Oh, and before New Zealanders start getting cocky and thinking they're the entire victims in all of this, just getting taken over by all these big bad bikers from Australia, New Zealand has deported its own 501s under similarly vague conditions in the past few years and that these guys have bloodied their own biker gang chapters in, say, Fiji and the Cook Islands and elsewhere. Quote, the outlaw motorcycle gangs are one of the key links between syndicates and cartels and the Australian and New Zealand drug markets.
The Pacific is caught right in the middle, says a security official on a recent Lowy Institute paper. Places like Auckland and Suva now have established networks of Sinaloans and Haliskans marshalling huge shipments of meth and cocaine. And Pacific Island nations now have chronic addiction problems of their own, where literally nothing of the sort existed just a few years ago, like absolutely zero.
Major police operations have snagged consignments of drugs hidden in heavy machinery and avocado pulp in New Zealand. I mean, guys, if you're going to go subtle, don't do avocados. And customs, as I mentioned, they are really struggling to get a handle on this.
In some cases, Asian and Mexican groups have even paired up to form mega cartels in the Pacific, which is definitely something they've done with fentanyl going into the United States. And I guess the precursors for meth are mostly coming from China to Mexico too on boats. And again, there's tons of geopolitics here, but let's just say China and Australia are not the best of friends right now. If you don't know it, Australia is the main country backing up the US in their trade war against Beijing.

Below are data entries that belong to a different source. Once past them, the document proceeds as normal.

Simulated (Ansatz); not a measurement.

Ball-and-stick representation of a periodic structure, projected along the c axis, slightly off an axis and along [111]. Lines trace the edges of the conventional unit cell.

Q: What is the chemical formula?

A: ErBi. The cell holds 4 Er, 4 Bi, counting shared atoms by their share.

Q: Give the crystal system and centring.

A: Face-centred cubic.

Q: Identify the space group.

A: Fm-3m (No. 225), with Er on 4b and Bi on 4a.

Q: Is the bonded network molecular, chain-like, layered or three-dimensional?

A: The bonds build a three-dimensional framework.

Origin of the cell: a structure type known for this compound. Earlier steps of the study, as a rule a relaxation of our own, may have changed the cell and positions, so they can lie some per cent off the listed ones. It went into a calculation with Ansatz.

And if you believe China is trying to destabilize America with fentanyl, well, it's not hard to conclude they're at least turning a blind eye to narco crime in the Pacific to screw over another enemy. Oh, man, dude, that is very depressing. And also, you know, it's working for them, right? It's working very, very well. Yeah, we don't bring a lot of optimism on this show. The world is a broken, dark place.
Now, according to sources I spoke to over the last few weeks, which is something that's fun to say, we are beginning to see the kinds of cases of coercive corruption the cartels use in Latin America to get people to be so-called doors, right? These are port officials, stevedores, baggage handlers, air stewards. These are the people that organized criminal groups really rely on to get stuff across borders.
Here's customs investigator Bruce Berry again, quote, New Zealand corruption is normally in the realm of money. I'm paying something to do something, to survive or thrive. When you look at the Sinaloa, they don't use money. They use intimidation. They use threats. Now, Berry adds, quote, the cartels can control the shore parties, he means biker gangs, much more effectively because they know where your family lives. You don't want to end up hanging from an overpass.
Guy's a pretty good quote machine, to be fair. Coke use is through the roof in Australia. I think Sydney is still the world's most lucrative per capita market for the drug. It's always been super, super rare in New Zealand and even less common across the smaller Pacific nations. But even that is changing.
Last year, it's used here, let by 93%. And there was a recent spate of ODs on fentanyl being cut in gear right here in Wellington, which is pretty alarming. Yeah. I mean, if Fent is starting to show up, things are going to get way, way worse. Yeah. It's like, there's like a real bourgeois attitude to drug crime here. I think they just don't think it can happen and it's well on its way. Anyway,
Anyway, the Comancheros are now widely reported to be the most dangerous gang in Australia, which is saying something considering all the crazies over there. And they've pretty much won the top spot here too, thanks to that ruthlessness and ability to hook up with chapters across the region. And because they live more of a flashy bling cartel lifestyle than the homegrown gangs...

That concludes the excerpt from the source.